The Incredible, Subservient, and Sociopathic Genies

Pope Leo spoke about AI this week, calling it a Tower of Babel. Just maybe he meant "babble"... 

In 1992, when I was hired as the youngest Recycling Program Manager tbda Deputy Division Director at MA DEP in Boston, there was a DOS computer upgrade in progress. The Commonwealth of Massachusetts was in the process of upgrading computers and monitors from green-screen monochrome Caldera DOS generation (will try to remember the word and spreadsheet programs, pre Office...) computers, used mostly for inter-office emails. Many staff would print all of their emails as backup - the "paperless office" was a laughing point then. 

I'm a little hazy on what was available for "the internet" then, but I know people were talking about it. Staffer Bob Whitcher (a lowly Republican "political favor appointee" as described by my Dukakis managers) took me to an early internet cafe where they were trying to DSL an America OnLine (AOL) page.  Bob was describing this to me as the "future", something that would have an incredible effect on the entire economy.  We left before the page loaded. I both understood that Bob was an incredibly undervalued teammate, and at the same time saw that for this particular moment, internet was hype.

I'm also rusty on how exactly I did the research and gathered the data for my first big splash that year, the paper I wrote "Value Added By Recycling Industries in Massachusetts". It was to me a pretty obvious and non-political paper, just showing that recycling's success was not to be measured by the price of scrap at the local recycling depot if tens of thousands of jobs were at recycled paper, metal and glass mills that depended on the feedstock, and made products in competition with virgin material use factories near subsidized natural virgin resources...
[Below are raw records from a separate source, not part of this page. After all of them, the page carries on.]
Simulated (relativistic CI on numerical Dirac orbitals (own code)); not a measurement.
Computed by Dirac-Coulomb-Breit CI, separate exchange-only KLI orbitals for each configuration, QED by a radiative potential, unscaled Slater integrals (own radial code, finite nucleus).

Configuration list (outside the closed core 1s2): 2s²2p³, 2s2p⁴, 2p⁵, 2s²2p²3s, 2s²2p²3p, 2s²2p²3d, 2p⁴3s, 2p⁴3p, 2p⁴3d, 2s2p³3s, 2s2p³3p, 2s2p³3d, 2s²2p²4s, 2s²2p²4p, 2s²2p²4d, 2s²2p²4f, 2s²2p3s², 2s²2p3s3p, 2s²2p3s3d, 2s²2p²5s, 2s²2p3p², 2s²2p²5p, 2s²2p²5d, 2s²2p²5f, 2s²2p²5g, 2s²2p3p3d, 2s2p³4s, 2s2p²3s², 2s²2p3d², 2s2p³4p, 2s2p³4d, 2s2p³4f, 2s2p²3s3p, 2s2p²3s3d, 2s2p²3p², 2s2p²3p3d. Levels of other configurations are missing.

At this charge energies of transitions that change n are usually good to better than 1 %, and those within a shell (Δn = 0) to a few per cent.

Today, I could probably write that paper in five minutes of prompts. Which means a dozen other people could, as well. Sure, I had a valuable external perspective. As a very recent former truck driver who delivered scrap office paper (including Earthworm's client, MA DEP, prnted backup emails) to one of the dozen large scale paper baling plants, who sold the bales to places like Erving Tissue in Western MA to make 100% recycled content tissue paper, I knew there was a "buyers market" and a "sellers market", when every other person at DEP and in the press was referring to a "bad market" and a "good market".

Years later, I was able to use the same logic and research skills to present the view of reuse of electronics from the perspective of buyers of the early MA DEP computers from Indonesia (photo from my son there this week), Singapore, Taiwan, Hong Kong, Malaysia, etc.  I hadn't driven a truck to those locations, they weren't like the local paper mills adding value on Massachusetts.  But like the recycling economy being bashed as "subsidized" which was laughable during the General Mining Act of 1872, the purchase orders for used devices published on Recycle.net lined up with the values offered under Silicon Sam Wasserman's RepairFAQ. 

The internet was indispensible to me, to this blog. And AI is probably going to be bigger than the internet, because it will be able to harness Calipari's Powers of Persuasion (another Bob Whitcher introduction).